In the spring of 1978, a crowd of family and friends gathered at the Cable Cove boat ramp on the southern shore of Fontana Lake, and unloaded assorted covered dishes and brilliant floral arrangements from their cars. Since the 1940s, when Fontana Dam was built and the valley flooded, the lake’s northern shore had only been accessible by boat. Four small crafts manned by Great Smoky Mountains National Park rangers arrived that day to ferry the group across the lake, where more rangers waited with all-terrain vehicles to transport folks to Cable Cemetery. For many, who were displaced when the lake was created, it was a homecoming, and their first chance in years to pay respects to the relatives laid to rest on the north shore.
These people had come to celebrate Decoration Day, a precursor to Memorial Day, and a decidedly Southern custom. It can fall on any Sunday in May or June, and is a time when families and sometimes entire communities come together to honor the deceased by cleaning burial sites and decorating graves with elaborate sprays of flowers and tokens of affection. Afterward, a cheerful fellowship of singing, sermonizing, and storytelling breaks out, as well as an old-fashioned buffet-style picnic known in the mountains as “dinner on the ground.” Decoration Day is still held throughout the South, and the celebrations that take place in WNC are deeply rooted in Appalachian culture.
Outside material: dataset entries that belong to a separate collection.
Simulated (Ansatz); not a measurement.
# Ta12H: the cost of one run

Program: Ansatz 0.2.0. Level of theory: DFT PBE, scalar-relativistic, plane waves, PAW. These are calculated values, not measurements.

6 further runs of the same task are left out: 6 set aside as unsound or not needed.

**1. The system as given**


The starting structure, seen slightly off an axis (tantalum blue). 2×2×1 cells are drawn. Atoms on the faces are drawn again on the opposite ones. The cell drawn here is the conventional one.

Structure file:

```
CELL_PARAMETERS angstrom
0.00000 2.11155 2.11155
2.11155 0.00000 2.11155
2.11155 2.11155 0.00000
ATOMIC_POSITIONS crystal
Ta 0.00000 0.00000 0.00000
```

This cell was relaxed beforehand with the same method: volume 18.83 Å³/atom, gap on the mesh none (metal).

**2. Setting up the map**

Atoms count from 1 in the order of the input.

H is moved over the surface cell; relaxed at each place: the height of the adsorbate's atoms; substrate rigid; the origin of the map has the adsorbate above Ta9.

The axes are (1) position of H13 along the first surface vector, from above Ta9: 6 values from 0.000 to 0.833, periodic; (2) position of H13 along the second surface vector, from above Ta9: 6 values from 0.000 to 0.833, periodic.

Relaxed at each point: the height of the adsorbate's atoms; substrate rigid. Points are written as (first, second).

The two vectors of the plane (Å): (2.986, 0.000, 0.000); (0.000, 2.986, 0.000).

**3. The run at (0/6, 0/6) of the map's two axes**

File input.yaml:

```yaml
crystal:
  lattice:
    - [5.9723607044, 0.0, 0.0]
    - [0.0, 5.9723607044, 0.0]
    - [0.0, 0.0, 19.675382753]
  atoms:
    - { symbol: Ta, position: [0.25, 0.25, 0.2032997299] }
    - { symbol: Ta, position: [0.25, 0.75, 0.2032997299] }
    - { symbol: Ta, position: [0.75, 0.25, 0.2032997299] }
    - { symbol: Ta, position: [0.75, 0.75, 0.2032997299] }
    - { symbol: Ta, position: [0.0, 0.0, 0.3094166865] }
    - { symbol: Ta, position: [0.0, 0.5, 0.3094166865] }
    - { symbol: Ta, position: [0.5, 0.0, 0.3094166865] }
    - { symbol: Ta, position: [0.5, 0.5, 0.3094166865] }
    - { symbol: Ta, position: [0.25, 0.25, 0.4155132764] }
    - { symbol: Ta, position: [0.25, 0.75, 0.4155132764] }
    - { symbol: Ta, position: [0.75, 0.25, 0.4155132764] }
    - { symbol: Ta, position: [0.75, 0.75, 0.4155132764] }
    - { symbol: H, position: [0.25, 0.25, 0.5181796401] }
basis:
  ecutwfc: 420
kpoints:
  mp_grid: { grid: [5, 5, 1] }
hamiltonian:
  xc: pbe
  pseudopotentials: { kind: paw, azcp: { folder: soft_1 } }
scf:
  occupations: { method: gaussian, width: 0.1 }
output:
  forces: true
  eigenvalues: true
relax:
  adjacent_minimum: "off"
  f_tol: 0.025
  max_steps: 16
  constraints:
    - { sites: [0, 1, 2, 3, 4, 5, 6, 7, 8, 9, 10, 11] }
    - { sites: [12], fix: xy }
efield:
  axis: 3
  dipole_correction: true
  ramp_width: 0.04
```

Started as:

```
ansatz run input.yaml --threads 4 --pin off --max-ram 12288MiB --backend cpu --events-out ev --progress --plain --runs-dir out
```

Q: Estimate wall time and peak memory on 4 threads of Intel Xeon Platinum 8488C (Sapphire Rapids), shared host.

It’s possible that Decoration Day came about through a blending of cultural antecedents brought to the mountain’s by early Scots-Irish settlers. One likely forerunner is the ancient Welsh and Scottish tradition called Flowering Sunday when, on Palm Sunday, graves were cleaned and decked with flowers. Another origin may be the mountain custom of funeralizing. In earlier times when someone died during the winter, inclement weather often postponed the burial until spring.
The tradition carried on after Civil War, when Southern women’s groups decorated the graves of fallen Confederate soldiers. The practice was adopted by Northerners in 1868 when the wife of General John A. Logan, commanding general for the Grand Army of the Republic, was touched by the sight of flowers placed on Confederate graves in Richmond, Virginia. Logan issued an order instructing Union veterans to likewise decorate the graves of their fallen comrades. Not everyone welcomed the practice. At the time, a Philadelphia newspaper referred to it as an “inappropriate imitation of a Rebel custom.” Despite the initial unease, the observance evolved into today’s Memorial Day.
While Decoration Day often coincides with Memorial Day, the two holidays are distinctly different. The latter honors the nation’s veterans, whereas Decoration Day remembers all of the deceased and every grave in a cemetery is adorned.
“There is a powerful and oft-cited social rule: No grave should go undecorated,” wrote husband and wife folklorists, Alan Jabbour and Karen Singer Jabbour in their book, Decoration Day in the Mountains.
This often brings such an abundance of flowers that burial grounds achieve “new heights of sumptuous creativity,” note the Jabbours. Other objects are also added, such as ornamental angels, deer, birds, and personal mementos specific to the deceased.
Historically, Decoration Day came in May, and certainly part of the allure of the celebration was the emergence of spring after a long winter of isolation. In many communities, it was the most anticipated holiday of the year, and a chance for kinfolk and friends to come together. Today, families plan reunions, baptisms, and even their vacations around the day.
“Decoration Day was the spring holiday that offered social engagement with the widest cross-section of relatives, friends and new acquaintances in the community,” wrote the Jabbours. “...to a young person in the 1930s and early 1940s, Decoration Day often seemed more exciting and more important than the other spring religious holiday, Easter. One telling detail is that girls and young women were more likely to get a new dress on Decoration Day than on Easter.”
Today, the decorations that continue at the North Shore cemeteries remain special pilgrimages for those with deep roots in the mountains.